Musical significance

While drummers are the butt of many drummer jokes (not unlike alto viola players) suggesting they wouldn't be real musicians, in reality good drummers are musicians with an ear for rhythm and musical form, who act as the rhythmic driving force for an entire ensemble. A drummer's main contributions are timing changes and, often overlooked by amateur drummers, dynamic range. This makes adrummer analogous to an orchestra's timpanist, providing rhythmic and melodic drama.
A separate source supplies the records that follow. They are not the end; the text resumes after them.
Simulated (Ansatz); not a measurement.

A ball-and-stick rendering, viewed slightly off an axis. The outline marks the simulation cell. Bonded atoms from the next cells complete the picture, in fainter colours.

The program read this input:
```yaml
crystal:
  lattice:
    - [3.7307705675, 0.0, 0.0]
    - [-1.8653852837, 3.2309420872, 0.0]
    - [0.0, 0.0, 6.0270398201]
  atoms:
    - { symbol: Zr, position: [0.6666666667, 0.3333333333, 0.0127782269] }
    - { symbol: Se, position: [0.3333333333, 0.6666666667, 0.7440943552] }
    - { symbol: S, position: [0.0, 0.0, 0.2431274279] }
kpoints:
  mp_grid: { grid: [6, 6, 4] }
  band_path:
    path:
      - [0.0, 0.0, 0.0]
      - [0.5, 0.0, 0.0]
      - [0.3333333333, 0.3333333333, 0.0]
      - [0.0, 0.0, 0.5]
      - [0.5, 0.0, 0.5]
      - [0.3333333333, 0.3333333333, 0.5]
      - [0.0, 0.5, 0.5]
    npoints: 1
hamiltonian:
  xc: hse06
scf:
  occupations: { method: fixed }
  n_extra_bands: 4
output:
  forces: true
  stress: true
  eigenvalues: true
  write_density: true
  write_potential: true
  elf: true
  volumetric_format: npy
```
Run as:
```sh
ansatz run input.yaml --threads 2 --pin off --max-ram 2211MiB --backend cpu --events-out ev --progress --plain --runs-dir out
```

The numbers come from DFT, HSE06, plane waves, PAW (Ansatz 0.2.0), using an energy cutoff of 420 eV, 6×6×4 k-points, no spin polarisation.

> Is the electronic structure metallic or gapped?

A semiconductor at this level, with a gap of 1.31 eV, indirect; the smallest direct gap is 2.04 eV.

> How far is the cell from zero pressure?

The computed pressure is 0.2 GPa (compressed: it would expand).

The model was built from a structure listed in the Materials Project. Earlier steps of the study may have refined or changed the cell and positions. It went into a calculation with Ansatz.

Percussion (along with song) is perhaps the most ancient form of music. In fact, some cultures have drum music, music that is performed by drums alone. The non-vocal sounds and rhythms of life, the most obvious being walking, are a kind of pre-music which elaborate and organize themselves through human intelligence and play into music.

Pocket Drummer

In the most general sense, a pocket drummer plays within the bounds (pocket connoting a defined boundary) of the music. The most important elements of staying in the pocket are keeping solid time, playing the appropriate groove, and putting fills where they are supposed to be without over or underplaying. Successfully playing in the pocket demonstrates not only technical proficiency, but also discipline and respect for preserving the fidelity of the particular music being played.

Studio Drummer

Ideally, a studio drummer is a virtuoso drummer who can play any musical genre (or combination of genres) asked of them. In the studio setting, a drummer will often be given a sheet of music to read with one or two words describing the style. From this basic information, an accomplished drummer will understand the groove and feel of the song. Some of today's most famous drummers, such as Steve Gadd, Vinnie Colaiuta, Dave Weckl, Dennis Chambers, Jimmy Cobb, Gary Chester, and David Garibaldi, have spent extensive time as professional studio drummers.

Military use

Drummers have played a key role in the military in past conflicts, such as the American Revolution, and the American Civil War, before motorized transport became widespread. Drums provided a steady beat to set the marching pace, even more then often accompanying wind instruments suchs as flutes (signal instruments such as bugles have another primary function), and kept morale up through music. Naturally they were employed in various ceremonies, including ominous drum rolls accompanying formal floggings on board ships or in penal colonies. Typically the buglers and drummers belonging to the companies (which often have one of each) are generally massed under the sergeant-drummer and on the march play alternately with the band of a regiment or batallion.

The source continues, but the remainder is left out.